The federal Court of Appeals yesterday blocked the open season on the government's health insurance program from beginning on Monday after deciding that too much confusion surrounds the program for federal workers to make informed comparisons of premium costs and benefits.
The open season is traditionally a chance for 10 million federal workers, retirees and dependents to shop around for the health insurance coverage best suited to their needs. A federal court order issued last month had cleared the way for it to begin Monday.
But the appellate court -- acting on an appeal from the Office of Personnel Management -- said it would halt implementation of that order pending a hearing on whether an open season ought to be held at this time.
However, the court did order that a limited open season be held for new government employes who are not yet enrolled in an insurance plan. OPM said yesterday that the relatively few new employes affected have always had the option of signing up for health coverage next year.

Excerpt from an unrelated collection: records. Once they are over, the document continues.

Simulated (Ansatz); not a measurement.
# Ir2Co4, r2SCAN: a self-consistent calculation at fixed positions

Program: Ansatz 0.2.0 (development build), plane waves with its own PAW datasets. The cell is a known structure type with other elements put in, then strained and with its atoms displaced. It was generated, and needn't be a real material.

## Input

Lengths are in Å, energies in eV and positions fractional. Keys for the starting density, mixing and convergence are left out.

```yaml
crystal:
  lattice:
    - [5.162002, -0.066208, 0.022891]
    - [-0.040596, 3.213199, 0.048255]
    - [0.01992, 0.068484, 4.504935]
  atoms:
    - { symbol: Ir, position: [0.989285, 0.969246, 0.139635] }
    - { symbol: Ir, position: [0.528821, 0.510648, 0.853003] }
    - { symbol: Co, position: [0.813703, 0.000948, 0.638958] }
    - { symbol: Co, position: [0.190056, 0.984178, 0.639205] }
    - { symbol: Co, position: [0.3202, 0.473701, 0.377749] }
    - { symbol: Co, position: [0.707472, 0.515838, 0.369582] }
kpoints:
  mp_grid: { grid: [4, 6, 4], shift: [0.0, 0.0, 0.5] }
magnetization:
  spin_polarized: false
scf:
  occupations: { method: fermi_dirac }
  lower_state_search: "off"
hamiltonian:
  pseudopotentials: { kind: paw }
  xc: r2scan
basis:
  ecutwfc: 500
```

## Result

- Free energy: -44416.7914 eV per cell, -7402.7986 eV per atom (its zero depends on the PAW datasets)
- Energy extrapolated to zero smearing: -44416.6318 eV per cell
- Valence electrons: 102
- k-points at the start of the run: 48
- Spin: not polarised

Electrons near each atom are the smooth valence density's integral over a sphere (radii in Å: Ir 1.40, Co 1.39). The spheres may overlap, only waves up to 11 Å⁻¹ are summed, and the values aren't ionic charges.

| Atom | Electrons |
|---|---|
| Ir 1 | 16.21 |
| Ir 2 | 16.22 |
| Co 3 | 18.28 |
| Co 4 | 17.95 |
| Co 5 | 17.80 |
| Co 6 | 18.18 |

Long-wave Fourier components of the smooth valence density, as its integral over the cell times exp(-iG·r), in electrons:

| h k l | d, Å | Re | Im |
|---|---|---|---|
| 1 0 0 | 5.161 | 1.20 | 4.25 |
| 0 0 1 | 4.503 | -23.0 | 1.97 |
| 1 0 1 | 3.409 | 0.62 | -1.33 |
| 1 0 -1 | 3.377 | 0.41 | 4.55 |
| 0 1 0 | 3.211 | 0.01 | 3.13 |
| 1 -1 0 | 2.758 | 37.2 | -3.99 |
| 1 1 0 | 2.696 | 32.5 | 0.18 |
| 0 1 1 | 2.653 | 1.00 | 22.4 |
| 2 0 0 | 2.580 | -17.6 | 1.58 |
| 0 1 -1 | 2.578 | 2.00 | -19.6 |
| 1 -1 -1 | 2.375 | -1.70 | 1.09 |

The court said it also would halt, pending a hearing, another federal decision ordering OPM to roll back some of its cuts in health benefits.
Employe groups said late yesterday they expected the open season issue to be resolved and a shopping around period to be held within 30 days. But OPM said it didn't expect a decision for at least 30 days and hoped the open season could be postponed indefinitely until Congress can enact legislation to change the way the current health insurance program operates.
The appeals court ruling is the latest development in a legal battle that has raged since OPM director Donald J. Devine told employe groups last summer that he planned to cut health insurance benefits and raise premiums in order to trim the government's share of health insurance costs under the Federal Employe Health Benefit Program.
Several unions successfully challenged some of those cutbacks in federal court, and OPM had then sought to postpone holding an open season.
The agency yesterday began recalling a packet of health insurance information it had begun distributing Thursday, information that indicated health insurance costs for federal workers would jump an average of 40 percent next year.
"The program needs a period of stability so it can settle down and people can make orderly decisions," Devine said in a telephone interview. "We could have had the kind of panic similar to a run on the bank."
OPM said the court ruling furthered its efforts to save taxpayers "hundreds of millions of dollars" and keep insurance premiums from climbing higher. It said it now planned to proceed with the additional benefit reductions that had been ruled illegal by a federal judge and was confident of being "vindicated" by the appellate court.
The reaction of union groups was mixed. The National Treasury Employes Union said it was "pretty disappointed" in the appeals court ruling and blamed Devine for "creating chaos in the health program and then using it as an excuse to go forward" with benefit reductions.
But American Federation of Government Employes chief Kenneth Blaylock said he applauded what he said was the court's decision to hold off the open season until the confusion created by "OPM's tardiness in preparing appropriate" health insurance information is cleared up.
Both unions said they were confident both the open season and the rollback of benefit cuts would ultimately be sustained by the appeals court.
Devine, who has likened the health insurance cost increases to the government's willingness to play "tooth fairy," said he hoped to make specific legislative recommendations to Congress within the next two weeks that would revamp the program and adjust funding formulas.
"The chaos has been in this thing a long time before I came along," he said.